Over-optimistic forecasts for passenger demand have left taxpayers “saddled with £4.8 billion of debt” over the HS1 Channel Tunnel rail link, a report by MPs said today.
These "unrealistic estimates" for the London to Folkestone HS1 link must not be repeated when the business case is made for the proposed London to Birmingham HS2 high-speed line, the report said.
Total taxpayer support for the 68-mile HS1 over the period to 2070 is likely to be £10.2 billion, the report from the House of Commons Public Accounts Committee added.
International passenger numbers on HS1 are only a third of the 1995 original forecast and two-thirds of the level the Department for Transport (DfT) forecast in 1998, said the committee.
It went on: "Over-optimistic and unrealised forecasts for passenger demand on HS1 left the taxpayer saddled with £4.8 billion of debt."
The report added that the delivery of regeneration benefits from HS1, on which high-speed Eurostar trains travel, "suffered from a lack of effective leadership from the centre".
The committee said the department "does not have sufficient understanding of the economic impact and regeneration benefits of transport infrastructure, compared with alternatives, so is not able to make fully informed investment decisions".
The report added that the DfT "gives insufficient attention to evaluating its major projects" and should develop evaluation frameworks for all current major projects including the under-construction cross-London Crossrail scheme and HS2.
The LCR company was awarded the contract to build HS1 in 1996. The DfT agreed to restructure the deal in 1998, guaranteeing most of LCR's debt, after Eurostar revenues were substantially below LCR's forecasts.
Commenting on the report today, Public Accounts Committee chairman Margaret Hodge said: "While HS1 provides an efficient service, contributing in an important way to British transport infrastructure, there were costly mistakes in the history of the project. These must not be repeated with HS2.
"HS1 was supposed to pay for itself but instead the taxpayer has had to pay out £4.8 billion so far to cover the debt on the project."
She went on: "The root of the problem is the inaccurate and wildly optimistic forecasts for passenger numbers.
"The DfT failed to take into account the growth of low-cost airlines or the competitive response of the ferry companies.
"This isn't the first time that over-optimistic planning and insufficiently robust testing of planning assumptions has got the department into trouble. My committee's report on the East Coast Mainline raised similar concerns."
Ms Hodge said some of the DfT's assumptions about the benefits of faster travel were "simply untenable".
"For example, the time business travellers save by using high-speed rail is valued at £54 per hour yet the time commuters save getting to and from work is only valued at £7 per hour.

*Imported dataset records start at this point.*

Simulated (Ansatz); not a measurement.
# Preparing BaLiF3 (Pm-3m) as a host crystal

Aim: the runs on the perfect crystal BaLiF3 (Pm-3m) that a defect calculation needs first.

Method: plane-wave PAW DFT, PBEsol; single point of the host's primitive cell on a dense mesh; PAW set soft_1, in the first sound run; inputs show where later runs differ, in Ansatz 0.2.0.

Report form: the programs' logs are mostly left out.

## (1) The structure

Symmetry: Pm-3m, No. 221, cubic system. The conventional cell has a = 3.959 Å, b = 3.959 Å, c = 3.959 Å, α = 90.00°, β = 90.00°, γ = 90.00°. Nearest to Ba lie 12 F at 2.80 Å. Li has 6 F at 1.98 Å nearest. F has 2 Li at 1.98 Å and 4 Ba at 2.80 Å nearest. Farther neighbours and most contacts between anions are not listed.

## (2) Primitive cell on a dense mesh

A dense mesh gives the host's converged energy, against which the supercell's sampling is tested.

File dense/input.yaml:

"It is difficult to see how this can be justified. The department also assumes that all time spent on a train is unproductive. And unrealistic assumptions about ticket prices act to exaggerate passenger demand forecasts."
Ms Hodge continued: "The DfT also told us that it had not considered the benefits and costs of alternatives to HS2 such as investment in broadband videoconferencing or investment in alternative, more local train routes.
"It is nonsense that the DfT does not have a full understanding of the wider economic impact and regeneration benefits of transport infrastructure, including HS1, to inform future investment decisions."
"All these things are crucial for proving the case for investment in long-distance travel and demonstrating value for money.
"The department must revisit its assumptions on HS2 and develop a full understanding of the benefits and costs of high-speed travel compared to the alternatives."
A DfT spokesman said: "As this report recognises, HS1 is a successful and central part of our transport infrastructure, carrying millions of passengers a year from a regenerated St Pancras (station in London) to the east of England and the continent.
"It was delivered on time and on budget and this report commends the 'exemplary' way the sale of the line was handled - generating more than £2 billion for the taxpayer, far exceeding market expectations."
The spokesman added: ""Our passenger forecast modelling has improved significantly since the original work for HS1 over 20 years ago, with better understanding of what drives passenger demand, better computer modelling and more computer power to do it.
"Network Rail predicts the West Coast Main Line will be full by the mid-2020s and HS2 presents the most effective solution to this looming capacity crunch facing our rail network. This is in addition to the jobs, regional regeneration and improved connectivity the project will deliver."